Airbnb is the biggest accommodation provider in the world, but owns no hotels. Uber is the biggest public transportation company in the world, but owns no taxis. We’ve all seen variations of this thought-provoking meme.
The sharing economy—the business model that connects hosts who have something valuable to share, with customers who want that shareable something—is changing the way people access services all over the globe.
“Simply put, the two-sided marketplace is established when a website or app allows economic exchange between two groups of users,” says Mathieu Halle VP of digital business for Nok Nok CAFE, an innovative Canadian tech start-up that’s bringing the sharing economy to coffee by allowing anyone to create their own coffee bar at home. “The success of a marketplace rests on its ability to generate a powerful network effect.”
According to Halle, understanding these three things is critical for two-sided marketplaces to work.
1. Value (for both sides)
It’s hard to grow a customer base in a traditional business, but it’s even more difficult for marketplace entrepreneurs. Building the two sides means attracting and developing two different kinds of customers at the same time.
Hosts need to have the will and resources to provide the service. Customers need to value the service: it has to fill a need and be convenient and/or cheap (or at least worth the price).
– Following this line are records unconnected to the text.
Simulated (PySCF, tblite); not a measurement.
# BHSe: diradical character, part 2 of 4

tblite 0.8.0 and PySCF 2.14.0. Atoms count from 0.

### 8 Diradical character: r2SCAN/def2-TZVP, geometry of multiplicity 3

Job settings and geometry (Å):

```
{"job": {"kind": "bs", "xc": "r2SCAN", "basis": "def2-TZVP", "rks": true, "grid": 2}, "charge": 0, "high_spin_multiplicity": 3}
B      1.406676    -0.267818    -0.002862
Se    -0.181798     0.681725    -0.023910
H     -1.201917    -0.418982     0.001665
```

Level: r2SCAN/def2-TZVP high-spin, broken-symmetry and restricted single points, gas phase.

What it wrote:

When the value proposition is clear and both sides quickly see how they can benefit by participating in the marketplace, they blend into something special: a thriving economic community.
Trust between users within the community is the golden door. That means clear and real information including pictures and ratings.
3. Consumers to ‘’consum-users’’
Sharing economy enterprises don’t just disrupt well-established sectors and give more power to consumers. In fact, consumers are the service: hosts become customers and customers become hosts.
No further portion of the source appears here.